I know that if my boyfriend told me he had to see if he could rekindle things with his pregnant ex so he could help raise her baby, I wouldn't just let him back in when he came back at the end of the day because it didn't work out.

Isn't it his apartment, though?  Who's paying the rent?

1 hour ago, Eyes High said:

I don't know how old Abigail is supposed to be, but Aidy Bryant is less than a year older than Zosia Mamet.

I was kinda wondering when I read that.  Does Aidy read "older" to some people just because she's heavier?

12 minutes ago, stagmania said:

Wow, I don't see Adam this way at all. Adam Sackler, honor-bound and sticking to commitments? Perhaps it's just the intensity of his personality that gives that impression, but in reality he has shown himself to be someone who will selfishly drop his partner to follow a new obsession with no hesitation.
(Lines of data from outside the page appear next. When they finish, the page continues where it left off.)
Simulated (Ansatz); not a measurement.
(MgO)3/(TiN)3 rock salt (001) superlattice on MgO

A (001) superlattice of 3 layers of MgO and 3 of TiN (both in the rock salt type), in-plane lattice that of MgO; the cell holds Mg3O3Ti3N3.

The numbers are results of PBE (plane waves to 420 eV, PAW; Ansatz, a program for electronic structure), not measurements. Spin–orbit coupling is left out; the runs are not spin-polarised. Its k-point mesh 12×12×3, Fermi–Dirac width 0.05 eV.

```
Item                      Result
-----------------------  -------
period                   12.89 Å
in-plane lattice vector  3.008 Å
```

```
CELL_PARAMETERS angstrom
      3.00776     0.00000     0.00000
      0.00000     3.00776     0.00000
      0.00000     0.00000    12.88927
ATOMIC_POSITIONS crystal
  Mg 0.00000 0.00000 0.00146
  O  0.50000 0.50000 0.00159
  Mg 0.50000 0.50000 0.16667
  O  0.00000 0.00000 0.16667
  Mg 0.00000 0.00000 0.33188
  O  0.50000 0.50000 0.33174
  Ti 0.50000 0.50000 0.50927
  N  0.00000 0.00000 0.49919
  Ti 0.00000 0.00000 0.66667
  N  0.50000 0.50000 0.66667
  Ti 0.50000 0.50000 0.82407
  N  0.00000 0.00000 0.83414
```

Okay, fair point--but I still don't think he would do it so quickly, within the same day as "white knighting" into the scene.  He certainly wouldn't want to be known as someone who would make an offer like that and the pull the rug out later the same day.  I mean, who would?  So I guess more what I'm saying is less about Adam specifically, other than to say I don't think he is the kind of monster who wouldn't care about pulling a "psych!" move like that.  He is IMO among the 99% of people who would either want a very explicit statement from the pregnant woman in question that she didn't want him, or would wait and at least give it a couple months to be able to say he gave it the old college try.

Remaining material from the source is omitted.